FRANKFORT, Ky. (WDRB) -- A regulation goes into effect nationwide on Dec. 18 that requires truckers to install electronic logging devices, or ELDs, in their vehicles. The ELDs electronically monitor the hours truckers drive.
Chad Reynolds, an independent truck driver who owns his own rig and has been driving for 18 years, said it will make it much harder to make a living on the road.
“It's not just a job," he said. "It's a way of life."
The regulation is designed to ensure that truckers do not go over federally mandated driving limits.
“You've got a time clock you got to look at," Reynolds said. "You're going to be under the gun all the time."
Truckers are limited to 11 hours driving time during a 14-hour period and then 10 hours rest. Reynolds said he can adjust for delays such as traffic jams on his paper log, but that isn't the case with the ELDs. He said they will slow down his delivery times.
“That five minutes here, that 10 minutes there is going to cost you a load, maybe two loads a week, which is going to be about $1,500-$2,000 a week for me,” he said.
Reynolds joined other independent truckers at the State Capitol in Frankfort on Monday as part of a nationwide protest against the ELDs.
“We want our representatives, our government, to hear how we feel,” said trucker and protest organizer Shelli Conaway.
The Kentucky Trucking Association, which represents the industry, supports the ELD mandate, though it supports delaying enforcement.
“In the long run, I think it's going to make it easier on the average truck driver," said KTA President and CEO Guy Young. "I know that it's made it easier on the average trucking company who's been implementing these over the few years."

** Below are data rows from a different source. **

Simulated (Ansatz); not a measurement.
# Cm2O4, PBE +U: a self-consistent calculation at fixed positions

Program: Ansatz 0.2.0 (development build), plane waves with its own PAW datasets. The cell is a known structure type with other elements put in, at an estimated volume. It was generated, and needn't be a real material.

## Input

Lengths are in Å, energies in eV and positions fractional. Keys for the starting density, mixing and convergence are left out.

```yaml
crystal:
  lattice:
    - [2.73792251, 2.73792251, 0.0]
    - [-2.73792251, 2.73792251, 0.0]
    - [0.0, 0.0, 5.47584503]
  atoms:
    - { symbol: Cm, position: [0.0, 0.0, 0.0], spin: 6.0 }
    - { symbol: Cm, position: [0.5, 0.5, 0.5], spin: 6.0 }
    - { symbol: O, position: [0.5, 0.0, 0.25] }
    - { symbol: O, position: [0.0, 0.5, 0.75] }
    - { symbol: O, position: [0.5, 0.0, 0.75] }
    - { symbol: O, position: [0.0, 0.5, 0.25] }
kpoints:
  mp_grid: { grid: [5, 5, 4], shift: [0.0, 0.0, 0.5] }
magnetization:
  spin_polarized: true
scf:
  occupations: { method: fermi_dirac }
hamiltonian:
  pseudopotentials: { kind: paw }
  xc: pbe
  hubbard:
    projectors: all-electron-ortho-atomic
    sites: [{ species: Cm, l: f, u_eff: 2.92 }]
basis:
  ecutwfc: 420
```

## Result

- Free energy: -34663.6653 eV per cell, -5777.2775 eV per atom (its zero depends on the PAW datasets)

But independent drivers said the trucking association does not speak for them. They said part of the problem is the ELDs themselves. They said they can be hacked and manipulated, and there is uncertainty as to which of the ELD brands will ultimately be certified for use.
The bigger issue, they said, are the rules regulating hours of service. They want the mandate put on hold until the issues can be resolved.
“I always said I would never quit, but this could retire me,” Reynolds said.